Showing posts with label Optimism. Show all posts
Showing posts with label Optimism. Show all posts

Wednesday, 12 December 2007

What is Cynicism Good For?

A friend of mine here in London--we'll call her Sarah-- is a corporate executive.

Sarah's firm recently merged with an American one, and she relayed to me the story of an email she received from an employee in the US. He was retiring after having worked with the firm for more than thirty years. The farewell email he sent round to the firm, she told me (with a disdainful smile on her face) was openly gushy... saying how much his years at the firm had meant to him, how much he would miss his colleagues, etc.

Sarah rolled her eyes as she recounted this to me. "Isn't that ridiculous?" she asked. And then she added, "That would never happen here in England."

I was a bit surprised by her reaction. I don't think I would have done any differently than that employee if I'd been at a firm for over 30 years. You develop relationships-- with people, with the institution. It shapes your life.
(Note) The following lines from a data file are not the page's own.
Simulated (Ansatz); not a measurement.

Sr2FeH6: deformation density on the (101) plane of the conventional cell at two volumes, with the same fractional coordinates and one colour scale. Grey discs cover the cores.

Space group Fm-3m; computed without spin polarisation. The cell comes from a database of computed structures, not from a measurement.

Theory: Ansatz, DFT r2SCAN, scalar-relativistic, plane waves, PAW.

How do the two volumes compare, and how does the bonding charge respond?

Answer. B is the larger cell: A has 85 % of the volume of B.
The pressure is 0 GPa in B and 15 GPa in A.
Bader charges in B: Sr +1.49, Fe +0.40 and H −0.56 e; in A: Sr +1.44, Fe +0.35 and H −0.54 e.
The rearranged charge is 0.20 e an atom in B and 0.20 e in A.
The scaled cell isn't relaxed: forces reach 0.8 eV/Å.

We then got into a long argument about how, in her eyes, Americans define themselves too much by their work (fair enough); how they constantly say how wonderful everything is without really meaning it (also mostly true); how they feel a need to paint everything with a "you-can-do-it" rosy tint (true again).

Sarah has a point about the way in which the cultural pressure to look and be happy distorts our behavior in the US (See for example, my friend Guy's American phrasebook for a humorous take on this). But I can't help but think that there is something equally peculiar about the energy and passion with which Sarah felt the need to attack her colleague's email.

Just like our American "you-can-do-it" stereotypes, cynicism is also a lens through which to see the world. I find it quite a lot here in London. It's often dressed up in sophisticated, even charming manifestations. My Rough Guide to London speaks of a nation-wide standard for journalists in which extreme cynicism is first quality on the checklist before getting a job as a writer or newscaster. Combined with the fact that the British, on average, have way more knowledge about what's going on in the world-- it makes for far better news coverage than what we get at home.

But like any point of view, cynicism has it drawbacks. It's fine to question things, fine to be smug about those who don't see the irony and sheer ridiculousness of everyday life... But at the end of the day, what's wrong with getting attached to one's workplace, as long as it's held in healthy balance? More fundamentally, what's wrong with believing that it's possible to live the kind of life you want to live?

I ask that rhetorically, of course. But I'm finding more and more that not everyone would see that as a rhetorical question. A realization unto itself.

Same friend tells me the story of a party we went to last weekend. She apparently met a lovely guy, also well educated. He asked her what college she went to at Oxbridge but first revealed his own college-- one of the most prestigious in Oxbridge. She tells him her college-- and, as she recalls-- he pauses for a moment, and changes the subject, as if to underline how much of a higher status he has.

Now, this isn't my culture. I've only lived here for less than six months. Sarah would be able to read his reactions better than I would.

...Except, I was at this party too. I met this guy. He seemed perfectly nice, a bit softspoken; indeed, even a bit diffident. Not the type of person, in short, who would go around averting his nose to different colleges at the most prestigious universities in the country.

I began to wonder. If I'd been in the exact same conversation, I would have read his reaction differently. Where she saw arrogance, I would have seen awkwardness. Where she saw discussions of status, I would have seen a simple exchange of facts.

Perhaps this is the exact meaning of culture-- that you can take the same exact set of inputs and interpret them completely differently. Perhaps I'm naive to not want to focus on what might rightly be a bit of status-flaunting by this guy at the party. I suppose, though, at the end of the day, I'd want to err on the side of interpreting life as fairly good, and people as fairly decent. Are the two interpretations equally valid?

Which brings me back to the question I posed as the title of the post. There's nothing inherently inferior or superior about the American tendency to celebrate heroic individualism and optimism. It's good for certain situations and distorts others.

But what is cynicism good for? When is cynicism the right lens to take to the world?

That, I might add, is not a rhetorical question.